The Newseum, the world's only interactive museum of news takes visitors behind the scenes to see and experience how and why news is made.

The Newseum is located at the intersection of Pennsylvania Avenue and Sixth Street, N.W., Washington, D.C., on America's Main Street between the White House and the U.S. Capitol and adjacent to the Smithsonian museums on the National Mall.

The exterior's unique architectural features include a 74-foot-high marble engraving of the First Amendment and an immense front wall of glass through which passers-by can watch the museum fulfil its mission of providing a forum where the media and the public can gain a better understanding of each others.

The Newseum, which features seven levels of galleries, theatres, retail spaces and visitor services, also offers a unique environment that takes museum goers behind the scenes to experience how and why news is made. Visitors can act as TV anchors relive great news stories of the past and fascinating experiences of breaking news as it happens at the Newseum.

It can only be described as the lone speciality museum of news, which provides the opportunity to explore the notions of the freedom of press, free speech and free sprit for all people around the world. It is indeed a fascinating opportunity for anyone explore the unforgettable images of the extraordinary evolution of news from the spoken stories of ancient times to today's world-wide information explosion. I was no exception.

The Newseum, which is conveniently located at the World Centre of The Freedom Forum in Arlington, VA, minutes from Jimo Memorial National Cemetery and the monuments of museums of the Washington DC, is funded by the Freedom Forum, a non-partisan international foundation dedicated to free sprit for all people.

The beginning of the visit, actually, starts with an overview of the world-wide reach of news where anybody can find the terms news in their own languages. It is also not at all a difficult job for any body to find “Sangbad” written in clear Bangla alphabet. It is almost like the masthead of one of the country's oldest daily newspaper Sangbad.

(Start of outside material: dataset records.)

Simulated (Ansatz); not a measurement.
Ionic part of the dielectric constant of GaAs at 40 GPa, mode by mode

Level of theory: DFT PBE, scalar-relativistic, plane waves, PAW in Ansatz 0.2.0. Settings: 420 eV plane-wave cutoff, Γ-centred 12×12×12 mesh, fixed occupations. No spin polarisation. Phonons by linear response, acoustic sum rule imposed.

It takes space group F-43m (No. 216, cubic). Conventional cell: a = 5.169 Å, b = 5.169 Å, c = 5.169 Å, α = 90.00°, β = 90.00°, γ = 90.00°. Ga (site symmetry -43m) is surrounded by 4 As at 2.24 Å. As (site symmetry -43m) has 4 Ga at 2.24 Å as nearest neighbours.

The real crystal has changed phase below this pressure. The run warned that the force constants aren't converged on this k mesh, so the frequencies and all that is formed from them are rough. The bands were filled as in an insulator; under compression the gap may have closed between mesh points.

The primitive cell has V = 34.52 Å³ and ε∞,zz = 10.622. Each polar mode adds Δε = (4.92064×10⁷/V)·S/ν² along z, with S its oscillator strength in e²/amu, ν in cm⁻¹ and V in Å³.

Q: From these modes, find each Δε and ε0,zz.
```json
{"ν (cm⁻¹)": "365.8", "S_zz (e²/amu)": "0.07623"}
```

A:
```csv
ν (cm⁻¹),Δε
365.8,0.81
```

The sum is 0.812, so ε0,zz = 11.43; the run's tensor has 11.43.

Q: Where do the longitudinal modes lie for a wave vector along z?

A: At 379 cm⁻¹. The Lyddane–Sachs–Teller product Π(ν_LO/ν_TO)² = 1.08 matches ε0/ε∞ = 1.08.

It was also really amazing to see a total of 1, 841 newspapers nameplates not only from the United States of America, but also from around the world on a huge News Globe just in front of the front desk of the museum. Experiencing a break through the panorama of news on a 126 foot long seamless video wall featuring live satellite feeds of today's news around the world and multi-screen video programmes about Newseum exhibits is, undoubtedly, another spectacular attraction of the Newseum. During a trip, a visitor can easily learn what was happening in the world the month and the year he or she was born and also watch great moments in history in the area's only high-definition video theatre. A newspaper reporter, editor or photojournalist can test his or her skills just using the interactive touch screen monitors located in the Newseum. There is also a chance to explore the difficult ethical questions very often faced by journalists.

That's not all. There are lots of alluring attractions in and outside of the 72,000 square-foot museum. It provides an opportunity to view the greatest display of historic newspapers, magazines and news broadcasts ever assembled.

Then there is the Freedom Park that celebrates the spirit of freedom and the struggle to preserve it. The park features the Freedom Forum Journalist Memorial, which honours journalists who have died while trying to report the news, and an international collection of icons representing historic milestones in the pursuit of Freedom. It's an elegant spiral of glass and honours more than 1,500 journalists across the world; new names are inscribed on the memorial each year. The name of those Bangladeshi journalists, who were brutally killed till now while reporting the news, are also inscribed on the glasses of the memorial.

In order to celebrate the freedom that was restored to Eastern Europe after the fall of the Berlin Wall in 1989, eight sections of the original Berlin Wall pieces were placed outside Germany. Behind the wall is an original guard tower that once stood less then a mile from the check point Charlie.

It is really the fascinating to walk among icons of freedom that symbolise the victory over oppression and remind us that the struggle for liberty continues around the world. Icons on display include a toppled statue of Lenin brought from the former Soviet Union, a bronze casting of the jail-cell door from Martin Luther King Jr's imprisonment in Birmingham, Alabama; and replicas of the Goddess of Democracy from Tiannamen Square and the Freedom Forum Statue that stands atop the US Capitol.

The Newseum is funded by The Freedom Forum, a non-partisan, international foundation dedicated to free press, free speech and free spirit for all the people.In fact, the Freedom Park is a cooperative effort of the Freedom Forum, West field Reality Co., The Rosslyn Community and Arlington County, Virginia. The park, which is open daily, dawn to dusk and the admission to the NEWSEUM and the Freedom Park, is totally free.

(The writer is a Freedom Forum Fellow at the Graduate School of Journalism at University of California, Berkeley, California, USA and now working as Attaché de Presse, Embassy of France, Dhaka)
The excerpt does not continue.